Tidy up for Yudof

Chris Hamilton

As part of the more than $1 billion needed to repair and renew University facilities state-wide, officials are moving ahead with plans to spend $840,000 to repair Eastcliff mansion.
The work underway at the 27-room residence, which houses the University president and family, will include a new roof, an elevator for disabled people, interior repair, exterior painting and code improvements.
According to Ramsey County property records, the house is now valued at about $1.3 million.
Nine years ago, $1.5 million worth of costs not approved by the regents helped force former president Ken Keller to resign.

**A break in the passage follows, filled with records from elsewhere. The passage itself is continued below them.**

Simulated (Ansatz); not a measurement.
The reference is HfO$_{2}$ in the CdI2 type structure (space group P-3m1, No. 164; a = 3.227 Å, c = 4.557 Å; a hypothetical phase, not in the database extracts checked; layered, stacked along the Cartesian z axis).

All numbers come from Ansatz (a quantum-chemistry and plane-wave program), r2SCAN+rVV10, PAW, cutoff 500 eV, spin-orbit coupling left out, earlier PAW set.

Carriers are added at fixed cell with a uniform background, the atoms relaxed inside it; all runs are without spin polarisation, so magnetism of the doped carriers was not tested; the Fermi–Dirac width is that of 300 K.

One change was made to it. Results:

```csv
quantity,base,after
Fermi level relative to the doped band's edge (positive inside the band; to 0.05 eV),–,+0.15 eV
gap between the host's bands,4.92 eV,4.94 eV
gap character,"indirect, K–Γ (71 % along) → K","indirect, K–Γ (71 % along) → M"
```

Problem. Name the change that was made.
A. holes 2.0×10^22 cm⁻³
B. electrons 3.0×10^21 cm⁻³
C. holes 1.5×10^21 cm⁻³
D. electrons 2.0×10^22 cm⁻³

Since the Keller controversy, the University has done little maintenance to the estate. The upkeep of the home has been virtually ignored since 1988, and the roof has not been repaired for about 30 years.
Tom Meyer, an architecture professor and chairman of the Eastcliff Technical Advisory Committee, said the repairs are needed to maintain the integrity of the structure.
“The bottom line really is that the roof is worn out,” Meyer said. “The paint is also falling off. It’s almost that simple in terms of why we’re doing it.”
Following the Keller controversy, two committees were organized to oversee the estate: the Eastcliff Technical Advisory Committee, and Friends of Eastcliff.
The latter committee raises private donations for enhancements to the mansion not appropriate for University funds. For instance, the committee acquired $17,000 this summer for a new washer and dryer, recessed lighting and storage for University President-designate Mark Yudof’s art collection.
Regent Patricia Spence chairs Friends of Eastcliff and supports the repairs. During the past year, Eastcliff has held more than 100 events and hosted more than 4,500 guests. Because the estate doubles as a place for University functions, such as formal dinners, she believes it is a valuable tool.
“This home is not just a home, it has a public usefulness,” said Spence. “It has more value to the University as far as public relations than just a home.”
The decision to begin renovations now was based on need as well as timeliness. When the Hasselmos move out June 30, there will be a 30-day period before the Yudofs move in.
“It’s just so heavily used, it’s difficult to find a time when the work can be done effectively,” said Jo Anne Jackson, senior vice president for Finance and Operations.
A master plan for upkeep and renovations was organized by the Technical Advisory Committee in 1990. In 1995, Friends of Eastcliff and the University spent $204,000 on handicap accessibility and landscaping. After the elevator is installed, Eastcliff will fully meet American Disabilities Act requirements.
Funding for the current renovations of Eastcliff were first introduced by Gov. Carlson last January. The governor proposed $500,000 to be matched by the University. Legislators killed the idea.
On June 12, the President’s Recommended Operating Budget Plan requested $640,000 for Eastcliff. These funds, which are expected to be approved by the Board of Regents on July 10, would come from a central reserve account used for one-time spending projects, such as the Northrop Auditorium project, currently underway.
The other $200,000 for Eastcliff comes from the repair and replacement budget for the mansion. Budgeting for expected maintenance traditionally has not been embraced by University officials, a fact Regent Jessica Phillips, chairwoman of the facilities committee, is trying to change.
“The problem is that we haven’t invested in the depreciation of our facilities,” said Phillips. “This is normal for public institutions because the state provides for new buildings. But we’re trying to change that now and start investing in maintenance.”
The state provided $47 million this year for the capital budget, which allocates funds for the construction and repair of buildings. Out of that money, 80 percent is devoted to renewal or adaptation, said Eric Kruse, associate vice president of Facilities Management.
Since 1994 the University has completed five system-wide, whole building renewals. There are currently three buildings in the design or renovation stage, and 11 more buildings are slated for renewal.
There are also between 70 and 100 partial building repair and replacement projects currently in process, including Eastcliff.
Another deferred maintenance project is the construction of a new art building. The current building is operating with more than $8 million in code violations and is undergoing an asbestos abatement. A new building is in the pre-design phase and is on next year’s capital budget considerations list.
Michael Johnson, a senior ceramics student, is not amused by the administration’s choice to place Eastcliff over the art department.
“I think it’s typical of the same old same old prioritization at the University,” said Johnson. “It’s typical of the kickbacks provided for who’s making money for the University.”
Kruse said the art department renewal just has not been feasible.
“The art department building has not been a priority over time,” said Kruse. “We do not have the resources right now to renovate or renew it.”